Five Types of Trademarks: Generic, Descriptive, Suggestive, Arbitrary, and Fanciful

By John DiGiacomo

Trademarks are valuable business assets. Trademarks help your business grow by creating customer loyalty and awareness of your products and services. Customer loyalty and awareness help a business maintain its market share. Repeat customers are an important key to success. Further, if created and nurtured properly, trademarks can help your business expand into new markets and into new lines of products/services by “bringing” loyal customers to your new product line and/or market.

Legal scholars and officials at the US Trademark Office recognize five different types of verbal trademarks or service marks:

  • Generic
  • Descriptive
  • Suggestive
  • Arbitrary
  • Fanciful

Generally speaking, generic trademarks cannot be registered with the Trademark Office unless, over time, the generic trademark comes to have what is called “secondary meaning.” A generic trademark is one that does not function as a trademark. By its nature, a generic trademark does not — cannot — “connect” in the minds of consumers a commercial source of goods with a product or service. A generic trademark either identifies a broad type of product/service, like LAW FIRM, or uses common words, like TRIANGLE or BLUE. Since it does not function as a trademark, a generic trademark has no strength.

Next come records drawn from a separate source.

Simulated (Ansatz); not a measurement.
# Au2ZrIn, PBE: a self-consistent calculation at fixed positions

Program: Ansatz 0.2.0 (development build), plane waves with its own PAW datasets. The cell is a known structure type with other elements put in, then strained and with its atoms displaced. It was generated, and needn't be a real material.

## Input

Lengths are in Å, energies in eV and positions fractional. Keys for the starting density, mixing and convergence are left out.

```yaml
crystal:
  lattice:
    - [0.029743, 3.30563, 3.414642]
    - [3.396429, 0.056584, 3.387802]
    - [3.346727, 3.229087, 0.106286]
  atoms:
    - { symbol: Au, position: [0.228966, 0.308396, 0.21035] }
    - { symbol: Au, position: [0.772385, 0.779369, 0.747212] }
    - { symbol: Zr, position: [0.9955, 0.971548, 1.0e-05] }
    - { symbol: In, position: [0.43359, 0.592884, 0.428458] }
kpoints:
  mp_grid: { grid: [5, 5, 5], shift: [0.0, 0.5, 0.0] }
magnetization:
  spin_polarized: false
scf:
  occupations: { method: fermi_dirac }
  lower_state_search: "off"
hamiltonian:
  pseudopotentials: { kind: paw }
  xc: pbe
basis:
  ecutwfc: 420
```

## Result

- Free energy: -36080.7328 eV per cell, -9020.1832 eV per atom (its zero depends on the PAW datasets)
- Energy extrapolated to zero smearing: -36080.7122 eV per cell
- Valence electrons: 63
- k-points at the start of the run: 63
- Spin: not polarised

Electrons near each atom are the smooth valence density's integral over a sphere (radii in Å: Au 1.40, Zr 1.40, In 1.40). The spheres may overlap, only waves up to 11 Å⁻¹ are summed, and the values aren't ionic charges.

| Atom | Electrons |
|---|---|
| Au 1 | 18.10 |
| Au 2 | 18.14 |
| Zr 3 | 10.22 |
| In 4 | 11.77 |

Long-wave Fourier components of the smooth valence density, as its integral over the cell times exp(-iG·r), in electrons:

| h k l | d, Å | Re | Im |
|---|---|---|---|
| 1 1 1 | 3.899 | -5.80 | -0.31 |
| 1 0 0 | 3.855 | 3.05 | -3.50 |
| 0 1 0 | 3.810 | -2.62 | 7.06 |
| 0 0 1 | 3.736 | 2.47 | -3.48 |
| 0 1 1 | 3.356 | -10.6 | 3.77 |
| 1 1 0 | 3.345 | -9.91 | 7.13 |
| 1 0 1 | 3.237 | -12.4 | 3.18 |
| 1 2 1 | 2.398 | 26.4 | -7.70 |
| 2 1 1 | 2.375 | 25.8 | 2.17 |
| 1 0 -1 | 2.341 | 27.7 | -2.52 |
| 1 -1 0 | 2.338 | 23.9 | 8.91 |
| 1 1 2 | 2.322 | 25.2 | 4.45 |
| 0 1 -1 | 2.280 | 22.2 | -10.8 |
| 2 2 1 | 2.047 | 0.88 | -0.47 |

By contrast, a descriptive trademark is stronger and CAN function as a trademark, but is still considered a weak type of trademark. Usually, a descriptive trademark must be given time to create and establish secondary meaning in the minds of consumers. As the name suggests, a descriptive trademark describes what products or services are being offered for sale or, sometimes, describes a location such as NEW YORK DAIRY.

A suggestive trademark functions better than a descriptive trademark, and is stronger since it is easier for consumers to “bring to mind” the “connection” between the mark and the product/service. This sort of trademark implies what goods or services are being offered for sale, but does not overtly describe them. Good examples include AIRBUS and KITCHENAIDE. Neither trademark describes a product or service directly, but evokes a sense of what is being sold. In the case of AIRBUS, it is air transportation and, with KITCHENAID, what is evoked is a sense of devices that are helpful for cooking. The KITCHENAID trademark is owned by the WHIRLPOOL corporation which is another good example of a suggestive trademark.

The strongest trademarks are arbitrary and fanciful. An arbitrary trademark is one where the words/phrase have no normal relationship to the product or service. The trademark APPLE is probably the most famous modern example using a “food” word in relation to computers. Trademarks based on surnames often fall into this category like TIFFANY.

Fanciful trademarks are one that use invented words like GOOGLE and XEROX. Fanciful trademarks are often considered to be the strongest type of trademark.